If you left Guardians of the Galaxy Vol. 2 unexpectedly moved by the finale, you can thank composer Tyler Bates, whose symphonic and choral work was perhaps his most accomplished yet in films. Bates, a former rock guitarist who still goes out on the road with Marilyn Manson from time to time, has not only built an entirely new career composing for films and television, he has built a very loyal clientele. As director David Leitch (the soon-in-theaters Atomic Blonde) told me for this latest Billion Dollar Composer section in Variety: “I don’t want to do a movie without Tyler Bates.” And as Guardians director James Gunn put it in a second story: Bates is “the most undervalued part of both Guardians films. They aren’t the Guardians of the Galaxy without Tyler Bates.”
It isn’t often that I go after a “scoop” — what we print journalists used to call getting to a hot story first. But when I heard that John Williams would not be scoring both of the Steven Spielberg films currently in production (The Papers and Ready Player One), I thought it was worth the effort. So we at Variety were the first to report that Williams will score The Papers, the Pentagon Papers story, and that Alan Silvestri (perhaps best known for such classics as Back to the Future and Forrest Gump) will be doing the sci-fi film Ready Player One. Silvestri is well known to Spielberg, who has produced a number of Robert Zemeckis films that he has scored over the years.
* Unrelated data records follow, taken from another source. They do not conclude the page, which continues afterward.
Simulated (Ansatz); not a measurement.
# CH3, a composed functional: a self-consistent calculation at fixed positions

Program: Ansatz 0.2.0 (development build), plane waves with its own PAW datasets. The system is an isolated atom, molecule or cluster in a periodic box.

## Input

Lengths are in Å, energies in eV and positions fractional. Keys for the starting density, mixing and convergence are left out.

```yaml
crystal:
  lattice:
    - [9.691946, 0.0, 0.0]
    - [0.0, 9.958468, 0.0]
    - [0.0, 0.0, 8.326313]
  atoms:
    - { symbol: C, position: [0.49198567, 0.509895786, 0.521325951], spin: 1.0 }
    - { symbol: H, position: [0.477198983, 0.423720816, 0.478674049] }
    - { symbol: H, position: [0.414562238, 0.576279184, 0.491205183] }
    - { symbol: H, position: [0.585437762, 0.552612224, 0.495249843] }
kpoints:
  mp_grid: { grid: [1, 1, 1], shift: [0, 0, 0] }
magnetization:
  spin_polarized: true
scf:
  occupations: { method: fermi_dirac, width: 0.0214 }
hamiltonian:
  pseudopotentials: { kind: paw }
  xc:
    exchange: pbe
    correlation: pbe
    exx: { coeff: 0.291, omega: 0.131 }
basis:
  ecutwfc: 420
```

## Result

As you know, I tend to wax nostalgic about classic TV music of the ’60s and ’70s. But there’s a lot of really exciting work being done now in television, too, and much of it was showcased in a Television Academy concert called “Words & Music” Thursday night, June 29, at the Academy’s Saban Media Center in North Hollywood. Music from Homeland, Luke Cage, Empire, Underground, Feud, Narcos, This Is Us, The Americans, The Good Fight and many others was played live by a 27-piece orchestra with a number of vocal soloists. I reviewed the evening here in a piece for Variety.
For my first Variety Artisans video, I interviewed veteran musical-theater songwriter Stephen Schwartz, the recent recipient of ASCAP’s Founders Award, at the renowned Nightbird Studios in Hollywood. He talked about the ASCAP honor, discussed the status of the Wicked movie (due, we hope, in 2019), and previews a new song that he has written for the stage version of Prince of Egypt, which will debut in Palo Alto, Calif., later this fall.
It’s always a pleasure to interview composer Randy Newman, and even more fun to attend a recording session for one of his movie scores. Newman loves the orchestra — and they love him, as you’ll read in a story for this week’s Variety — and for Cars 3, he used no fewer than 107 musicians. That’s more than most Star Wars movies. At 73, Newman is still at the top of his game, crafting a fine, expressive, even classically styled score for the latest Pixar film (his eighth; he’s won two Oscars and been nominated six more times for his songs and scores for such previous hits as Toy Story 1, 2 and 3, A Bug’s Life and Monsters Inc.) Pixar czar John Lasseter even showed up while we were at the session, and he raves about Newman yet again.
Composer Brian Tyler (The Fate of the Furious, Avengers: Age of Ultron) penned more than two hours of music for Universal’s remake of The Mummy, including a massive orchestra and choir recorded earlier this year at London’s Abbey Road. I interviewed Brian for Variety, which asked me to place the new Mummy score in the context of previous musical efforts along these lines — which gave me a chance to link to excerpts from past scores by James Dietrich, Hans J. Salter, Franz Reizenstein and Jerry Goldsmith. And not only did Back Lot Music gave us an exclusive four-minute track, but Tyler clued us in to an “Easter egg” of a hat-tip to Goldsmith that he quietly inserted into his own score.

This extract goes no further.